The Senate Democratic Caucus told reporters Friday morning that there is no way to fix the Alabama Accountability Act.
"The governor has seen the light and now he wants to do something about it" Sen. Hank Sanders, D – Selma, said of the governor's last minute effort to change the bill with an executive amendment.
Democrats have said since the bill passed on February 28th that the measure that provides tax credits to the parents of children in failing schools for them attend better public or private schools, that they were run over during the legislative process. The law also created a scholarship program for children to leave failing schools.
Sen. Quinton Ross said, "We want to go back to the original bill" referring to the first version of what became the Accountability Act, that created "flexibility" for school systems.
Gov. Bentley had touted that as a possible education reform for at least two years. Flexibility allows school systems to petition the State Board of Education for waivers from some state laws and guidelines with the goal of improving instruction.
Democrats were very critical of the governor's handling of the bill from the start. "He stood right here and talked about how historic it was" Sen. Ross, D – Montgomery, said.
Sen. Ross added, "He had 79 days to make a decision on the AAA and he didn't do anything."

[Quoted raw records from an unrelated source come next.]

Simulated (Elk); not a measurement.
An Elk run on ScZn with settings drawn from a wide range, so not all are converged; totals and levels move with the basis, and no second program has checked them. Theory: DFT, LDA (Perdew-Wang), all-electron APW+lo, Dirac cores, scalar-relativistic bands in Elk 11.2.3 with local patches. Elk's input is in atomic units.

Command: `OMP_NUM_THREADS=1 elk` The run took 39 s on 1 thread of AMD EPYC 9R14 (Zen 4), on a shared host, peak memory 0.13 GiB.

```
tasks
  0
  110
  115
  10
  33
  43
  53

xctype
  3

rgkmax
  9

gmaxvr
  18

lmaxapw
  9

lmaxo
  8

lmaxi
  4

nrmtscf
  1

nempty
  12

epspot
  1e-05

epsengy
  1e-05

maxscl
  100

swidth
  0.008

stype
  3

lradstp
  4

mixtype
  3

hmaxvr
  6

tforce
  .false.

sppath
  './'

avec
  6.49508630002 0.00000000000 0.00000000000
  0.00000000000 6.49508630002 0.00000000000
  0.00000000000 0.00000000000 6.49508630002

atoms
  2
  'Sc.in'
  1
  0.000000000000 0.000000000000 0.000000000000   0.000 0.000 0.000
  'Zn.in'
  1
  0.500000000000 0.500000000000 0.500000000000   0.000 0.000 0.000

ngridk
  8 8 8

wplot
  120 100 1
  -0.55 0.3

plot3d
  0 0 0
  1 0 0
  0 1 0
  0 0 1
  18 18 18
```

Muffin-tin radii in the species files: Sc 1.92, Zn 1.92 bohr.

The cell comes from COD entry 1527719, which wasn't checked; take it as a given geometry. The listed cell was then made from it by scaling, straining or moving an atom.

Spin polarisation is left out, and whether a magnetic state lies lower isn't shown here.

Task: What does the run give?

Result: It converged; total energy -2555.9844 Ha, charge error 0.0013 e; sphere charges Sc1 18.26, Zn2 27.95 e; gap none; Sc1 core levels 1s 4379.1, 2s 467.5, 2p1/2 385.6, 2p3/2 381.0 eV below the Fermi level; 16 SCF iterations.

Gov. Bentley introduced an executive amendment to the AAA Wednesday afternoon that would delay the tax credits and scholarship program for two years until the 2015-16 school year.
Sen. Del Marsh, the Senate's top member, announced Thursday evening that he would not bring up the governor's proposal for consideration.
Senate Democrats said they were undecided on whether they would support the governor's executive amendment, even if it was brought up for a vote.